All I need for Christmas

A big orange and some fresh pine boughs and "Silent Night." A few details bring back a snowy night in Minnesota years ago.

Published December 19, 2007 11:26AM (EST)

It was Christmas in the New York subways last week, musicians heading off to play Christmas gigs, and in the Times Square station a wild-haired old man out of a George Price cartoon pounded out "Winter Wonderland" on an electric organ, a rhythm attachment going whompeta-whompeta-whompeta, and two crazed battery-powered Santas dancing the boogaloo, nearby a young trumpeter giving "O Holy Night" a good working over, and then the doors closed and we racketed uptown as an old codger came into the car and launched into "Chestnuts roasting on an open fire" as he limped up the aisle, jingling his Styrofoam cup.
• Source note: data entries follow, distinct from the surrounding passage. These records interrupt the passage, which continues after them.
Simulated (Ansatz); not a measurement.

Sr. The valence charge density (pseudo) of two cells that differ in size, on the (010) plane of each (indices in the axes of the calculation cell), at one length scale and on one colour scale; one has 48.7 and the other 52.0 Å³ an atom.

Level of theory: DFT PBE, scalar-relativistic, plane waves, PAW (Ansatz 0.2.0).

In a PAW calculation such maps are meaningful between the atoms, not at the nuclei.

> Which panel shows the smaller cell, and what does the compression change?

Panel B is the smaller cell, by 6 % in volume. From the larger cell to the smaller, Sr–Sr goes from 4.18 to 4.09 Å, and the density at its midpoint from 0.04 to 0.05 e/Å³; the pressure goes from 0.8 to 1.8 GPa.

I am pretty much hardened to Christmas music, except at the end of the Christmas Eve service when the lights dim and the glories stream from heaven afar and the heavenly hosts sing Alleluia and then, from long habit, tears well up in my eyes and I weep for the dead who enjoyed Christmas so much and for humanity in general, and then we go sashaying out into the cold starry night and walk home.

A big orange and some fresh pine boughs and "Silent Night" are all I need, and cookies, of course. They are the strings that when I pull on them I pull up the complete glittering storybook Christmases of my childhood. Even in Manhattan, the combination of orange and evergreen and the holy hymn brings back a snowy night in Minnesota and the colored lights, the mound of gifts, the deluxe mixed nuts in the cut-glass bowl, the candles, the faint air of Lysol from the toilets, and the cologne of my uncles as they sit munching their peanut brittle.

I stood in line at a pine-bough-decked-out Starbucks behind a tall, beautiful, dark-haired woman who ordered a venti mocha latte, 180 degrees, seven pumps, 2 percent, no foam, and though the headphones around her neck were playing the Beatles who were back in the USSR spreading their broken wings and learning to fly, and finding Gideon's Bible to help with good Rocky's revival, the smell of chocolate and pine brought back the lights, the snow, the whole blessed day. The advantage of age: a few details stand for the whole, just as in poetry.

The aim of a festive season is to attain amiability, and perhaps actual joy, which we may find in our private moments but which at Christmas we seek to attain together, thus it is a true test of the power of the community to elevate its members, without which we may as well take to the woods. The family gathers, with its checkered history of jealousies and resentments, hoping to share warmth, to instill the most sullen member with a measure of cheer, and if it cannot do this, then it will break apart.

We left our families to escape our disapproving elders and find friendlier authority figures who give us permission to be original and write our own stories. All we parents, no matter how wonderful we may seem, have said and done bad things to children, and so we are relieved when they escape us without apparent permanent damage. And we hope for forgiveness, and for them to want to be with us at Christmas. But how can we make them happy this time, when we have failed so often in the past?

The beauty of Christmas is that it is not about us, our creativity, our fabulous décor, the glittering gifts we can afford, but about a story and ritual that lift us all. The other night I saw a young man standing on the corner holding a gas can and asked him if he needed a ride. He said he'd been to a party at his sister's house and a guy started beating up his sister and the young man jumped the guy and the cops came and broke it up and the young man had forgotten to ask his sister for money to buy gas for his car which was now out of gas and here he was on a cold night, far from home, a little drunk, and very broke.

I did what anybody else would've done, and all the way to the gas station and back he was a little incredulous, but that's Christmas. It isn't about me, just as it isn't about the shepherds in the pageant who are worried about forgetting their lines. Not a problem. We all know the lines. Just do what the others do and try to beam when it seems appropriate.

(Garrison Keillor's "A Prairie Home Companion" can be heard Saturday nights on public radio stations across the country.)


By Garrison Keillor

Garrison Keillor is the author of the Lake Wobegon novel "Liberty" (Viking) and the creator and host of the nationally syndicated radio show "A Prairie Home Companion," broadcast on more than 500 public radio stations nationwide. For more columns by Keillor, visit his column archive.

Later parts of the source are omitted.